Edelweiss analysts, who have also scaled up their earnings estimate at the target price---from Rs 280 to Rs 343---say, “We believe sustainable operational performance will restore confidence over execution, resulting in valuation re-rating. Reiterate ‘Buy’.” On Friday, the stock closed at Rs 260.5 (up 9.27 per cent) on BSE, after hitting a 52-week high of Rs 264.8, after the announcement of its results for the quarter ended September. On Monday, the stock touched a year’s high of Rs 274, before closing at Rs 268.45. Given the target prices, there is room for further upside.
Sep quarter results surprise
Revenues, at Rs 1,914 crore (up 27.6 per cent year-on-year and 11.6 per cent sequentially), were clearly ahead of expectations of Rs 1,811 crore, largely led by robust US formulations sales growth of 72 per cent at Rs 731 crore. A favourable exchange rate, better product mix and consistent improvement in capacity utilisation, after the company resolved the manufacturing issues with US FDA, helped post earnings before interest, tax, deprecation and amortisation of Rs 438 crore and margins of 22.9 per cent; these beat estimates of Rs 325 crore and 17.9 per cent, respectively. While margins improved 622 basis points annually and 497 basis points sequentially, net profit, at Rs 235 crore, was higher than the estimate of Rs 169 crore.
Robust growth in the US is likely to maintain its momentum. The company’s management expects growth in its US business to exceed 20 per cent in dollar terms. Analysts as Mahida believe high growth in the US will continue, as cephalosporin re-launches from unit-VI haven’t reached their potential highs. While the company clocked $4-5 million from cephalosporin sales in the September quarter and $8 million in first half of FY14, it expects to record $25 million in sales from the cephalosporin portfolio in FY14.
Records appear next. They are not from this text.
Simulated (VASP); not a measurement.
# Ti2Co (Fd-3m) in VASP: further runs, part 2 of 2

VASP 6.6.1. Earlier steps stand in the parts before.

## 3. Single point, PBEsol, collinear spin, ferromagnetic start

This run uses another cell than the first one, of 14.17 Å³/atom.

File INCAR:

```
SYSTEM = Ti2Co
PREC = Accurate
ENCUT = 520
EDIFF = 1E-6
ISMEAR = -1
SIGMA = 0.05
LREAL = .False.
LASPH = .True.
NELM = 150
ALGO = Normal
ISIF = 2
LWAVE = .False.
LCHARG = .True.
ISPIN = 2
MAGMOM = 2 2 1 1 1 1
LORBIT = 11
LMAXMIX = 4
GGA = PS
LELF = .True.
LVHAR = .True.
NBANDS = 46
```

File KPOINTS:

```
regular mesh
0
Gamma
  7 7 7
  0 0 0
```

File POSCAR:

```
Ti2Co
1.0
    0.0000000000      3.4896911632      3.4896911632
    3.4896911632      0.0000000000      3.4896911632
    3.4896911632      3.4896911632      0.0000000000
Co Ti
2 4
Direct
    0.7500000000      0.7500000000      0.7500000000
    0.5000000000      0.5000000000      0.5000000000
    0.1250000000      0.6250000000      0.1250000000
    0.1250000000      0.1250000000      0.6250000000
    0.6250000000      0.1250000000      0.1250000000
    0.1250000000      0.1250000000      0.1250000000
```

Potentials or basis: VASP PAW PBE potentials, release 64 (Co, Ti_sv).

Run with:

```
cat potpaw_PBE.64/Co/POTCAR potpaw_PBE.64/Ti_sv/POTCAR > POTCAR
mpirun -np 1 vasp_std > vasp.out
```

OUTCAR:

Growth in the US is likely to be further driven by the injectables portfolio. After the US FDA approval for unit-IV (specialised injectables-producing site), more ANDA approvals are expected. The company is expected to launch three injectables in the next 30-45 days, and these will address a cumulative market size of $68-80 million. Notably, all these three products are seeing a shortage in the US. While Aurobindo expects its injectable filings to cross the 100-mark in the next six months, against the current 43, analysts estimate injectable sales at $33 million and $45-50 million in FY14 and FY15, respectively. Reports suggest while the current monthly run for injectables from unit-IV is about $3 million, it may stand at $8-10 million in the next six-eight quarters. The company has invested around Rs 300 crore in unit-IV and has 36 injectable ANDAs pending approvals.
On a strong footing
The company’s chief executive, Arvind Vasudeva, said their European business had turned profitable in the UK, Germany, Spain and The Netherlands. The Portugal business, however, wasn’t profitable yet, though it was growing at a good pace. Operations in Italy, however, would take time to break even.
At Rs 405 crore, domestic sales grew just 7.9 per cent year-on-year during the quarter. It remains a weak area, dragging overall performance.